Kinetic Seas Incorporated reported its financial results for the first quarter of 2025, revealing a consulting revenue of $67,871, a significant increase from $10,554 in the same period of 2024. The cost of consulting labor also rose to $57,162 from $7,841 year-over-year, resulting in a gross margin of $10,708 compared to $2,713 in the prior year. Despite the increase in revenue, the company incurred a net loss of $223,891, slightly higher than the $199,338 loss reported in the first quarter of 2024. The loss per share remained consistent at $(0.01) for both periods.
The company experienced notable changes in its financial position compared to the previous fiscal period. Total assets decreased to $165,676 as of March 31, 2025, down from $190,417 at the end of 2024. Current liabilities also saw a reduction, totaling $1,349,148 compared to $2,212,497 at the end of the previous year. The stockholders' deficit improved to $(1,183,472) from $(2,022,081), reflecting a shift in the company's capital structure following a series of stock issuances and conversions.
Strategically, Kinetic Seas has undergone significant organizational changes, including a merger with Oncology Med, Inc. in January 2025, which has positioned the company to focus on artificial intelligence (AI) consulting and GPU cloud hosting. The company appointed new directors and issued a substantial number of shares to them and new employees, which has resulted in a shift in control. The company is now concentrating on five segments within the AI space, with an emphasis on education and training to facilitate the integration of AI technologies into existing businesses.
Operationally, Kinetic Seas reported a decrease in cash flow used in operating activities, amounting to $(90,423) for the first quarter of 2025, compared to $(182,700) in the same period of 2024. The company had no cash on hand as of March 31, 2025, and is actively seeking additional funding to support its operations. The total employee headcount has increased as the company expands its workforce to support its new business model. The company anticipates that operating expenses will trend higher as it hires additional personnel and incurs costs associated with its growth strategy.

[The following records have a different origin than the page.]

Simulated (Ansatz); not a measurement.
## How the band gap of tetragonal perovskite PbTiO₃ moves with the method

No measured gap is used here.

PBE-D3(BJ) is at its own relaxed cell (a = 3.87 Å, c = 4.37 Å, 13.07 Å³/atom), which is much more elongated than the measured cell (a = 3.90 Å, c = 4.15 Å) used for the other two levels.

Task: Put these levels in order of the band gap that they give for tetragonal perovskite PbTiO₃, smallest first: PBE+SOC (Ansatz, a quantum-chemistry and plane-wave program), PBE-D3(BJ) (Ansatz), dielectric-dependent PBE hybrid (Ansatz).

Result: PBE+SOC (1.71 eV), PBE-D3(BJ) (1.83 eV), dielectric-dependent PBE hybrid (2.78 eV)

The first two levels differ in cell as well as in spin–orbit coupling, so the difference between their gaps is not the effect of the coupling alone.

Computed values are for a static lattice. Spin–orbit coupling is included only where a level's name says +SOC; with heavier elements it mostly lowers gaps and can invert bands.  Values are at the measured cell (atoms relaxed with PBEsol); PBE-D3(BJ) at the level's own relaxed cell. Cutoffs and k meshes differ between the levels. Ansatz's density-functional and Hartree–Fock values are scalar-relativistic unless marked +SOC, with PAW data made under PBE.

Looking ahead, Kinetic Seas acknowledges the need for substantial capital to fund its operations and growth initiatives. The company plans to explore various financing options, including private placements of common stock and loans, to address its working capital requirements. However, management has expressed uncertainty regarding the availability of additional financing on acceptable terms, which could impact the company's ability to execute its business plan and achieve profitability in the future.
About Kinetic Seas Inc.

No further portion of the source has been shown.